All to ensure that we never actually talk to the person we do vote for. "Oh, yeah, the problems are totally a result of you chosing the wrong party and not because the person you elected isn't a mind reader and was left to guess about what you wanted."
That's just pruning the worse ideas until we have a clear last-loser.
We should not have people voting on a single issue (for the cons, it's whether corporations and rich people should continue to skate on their tax obligation) but "people vs monoliths" is kinda it.
"The Conservative Party has no real solutions for the affordability crisis"
... sure maybe, but do the Liberals? They've had a long time to fix things. Maybe it's time we start electing someone other than the two parties that brought us here.

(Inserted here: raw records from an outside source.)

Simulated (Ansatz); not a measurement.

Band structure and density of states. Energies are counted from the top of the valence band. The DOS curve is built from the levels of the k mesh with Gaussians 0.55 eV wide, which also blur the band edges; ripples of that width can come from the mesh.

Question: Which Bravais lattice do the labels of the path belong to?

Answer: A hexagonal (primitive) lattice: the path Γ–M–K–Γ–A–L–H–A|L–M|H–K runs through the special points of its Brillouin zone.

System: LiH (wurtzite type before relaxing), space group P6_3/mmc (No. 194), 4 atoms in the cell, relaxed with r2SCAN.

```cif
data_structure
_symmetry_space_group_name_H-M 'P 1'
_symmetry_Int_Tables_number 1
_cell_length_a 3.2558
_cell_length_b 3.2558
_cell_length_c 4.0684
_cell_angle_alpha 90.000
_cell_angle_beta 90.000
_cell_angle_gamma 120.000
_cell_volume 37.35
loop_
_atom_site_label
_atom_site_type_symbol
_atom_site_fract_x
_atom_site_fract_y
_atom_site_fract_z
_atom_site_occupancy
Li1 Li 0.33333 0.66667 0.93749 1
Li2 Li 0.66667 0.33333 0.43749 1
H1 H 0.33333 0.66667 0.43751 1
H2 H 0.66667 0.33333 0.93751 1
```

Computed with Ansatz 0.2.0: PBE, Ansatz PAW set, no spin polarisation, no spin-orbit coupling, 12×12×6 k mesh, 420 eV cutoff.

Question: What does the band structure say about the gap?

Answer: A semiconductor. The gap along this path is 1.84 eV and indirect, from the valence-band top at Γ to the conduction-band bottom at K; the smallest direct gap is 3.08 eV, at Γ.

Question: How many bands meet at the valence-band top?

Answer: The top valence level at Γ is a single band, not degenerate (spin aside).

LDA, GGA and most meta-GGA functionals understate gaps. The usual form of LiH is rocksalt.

The Liberal solution is to maximize the return on investment for real estate speculators, thus transferring as much wealth as possible from the poor to the ruling class. That's literally the whole reason the Canadian government was created by corporations and foreign rulers in the first place.
I mean, they've tried nothing else, they may as well try that (again).
Though I suppose, if they're really pressed, they could try to sell of whatever assets prior governments haven't already fire-saled. Maybe we can sell the St. Lawrence Seaway? Or sell off the NCC buildings to Cadillac Fairview? Or, better, call Doug Ford and ask if Di Gasperis has any interest in federal lands?
I fucking love that bootstrap saying. Like if you take even 3 seconds to think about it, it's obvious that pulling yourself up by the bootstraps is physically impossible.
People keep saying this but it rings hollow to me. There are plenty of ways to attack the CPC, but this meme is not one of them.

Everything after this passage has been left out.